Our focus was on the two primary tasks called out in our enabling resolution: to initiate a churchwide audit of how the Episcopal Church has lived into its 1976 commitment to provide full and equal claim to the love, acceptance and pastoral concern of the Church to its LGBTQ+ members and to begin the process of creating an archive of the history of the work for LGBTQ+ inclusion in the Episcopal Church.

We began our work grounded in prayer and deeply aware that we stand on the shoulders of so many who have gone before us in this holy task of turning that full and equal claim promised in 1976 from a resolution to a reality. And we were palpably aware of the awesome privilege of being called to do that work from the institutional center of the Church rather than from the margins where so many have labored for so long and so hard. It is a moment that makes the heart glad.

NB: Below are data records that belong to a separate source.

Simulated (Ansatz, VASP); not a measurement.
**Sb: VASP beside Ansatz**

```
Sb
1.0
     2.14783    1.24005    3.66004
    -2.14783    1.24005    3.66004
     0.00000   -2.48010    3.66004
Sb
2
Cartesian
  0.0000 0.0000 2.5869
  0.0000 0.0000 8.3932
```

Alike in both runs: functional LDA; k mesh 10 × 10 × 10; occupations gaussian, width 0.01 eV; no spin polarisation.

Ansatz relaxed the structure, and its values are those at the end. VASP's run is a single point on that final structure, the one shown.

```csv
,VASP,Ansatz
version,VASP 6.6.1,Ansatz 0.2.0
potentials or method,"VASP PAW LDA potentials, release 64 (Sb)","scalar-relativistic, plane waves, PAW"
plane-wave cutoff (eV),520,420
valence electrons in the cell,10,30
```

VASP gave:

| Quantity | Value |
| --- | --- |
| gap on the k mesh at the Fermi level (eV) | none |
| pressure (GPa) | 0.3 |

Yet even as we celebrate this historic turning point in our beloved Episcopal Church, we also recognize how much work there is still to do. We hold in tension the progress that has brought us this far on the road to full inclusion with the fact that there are still dioceses where same-sex couples do not have unfettered access to the same liturgical rites for marriage their opposite sex siblings do.

We are faced with the grim reality that there remain dioceses where systemic homophobia continues to disenfranchise LGBTQ+ Episcopalians from exercising their ordained ministries and with the fact that we are not yet a Church where God’s beloved transgender and nonbinary children can trust that the “Episcopal Church Welcomes You” sign outside our churches really means them.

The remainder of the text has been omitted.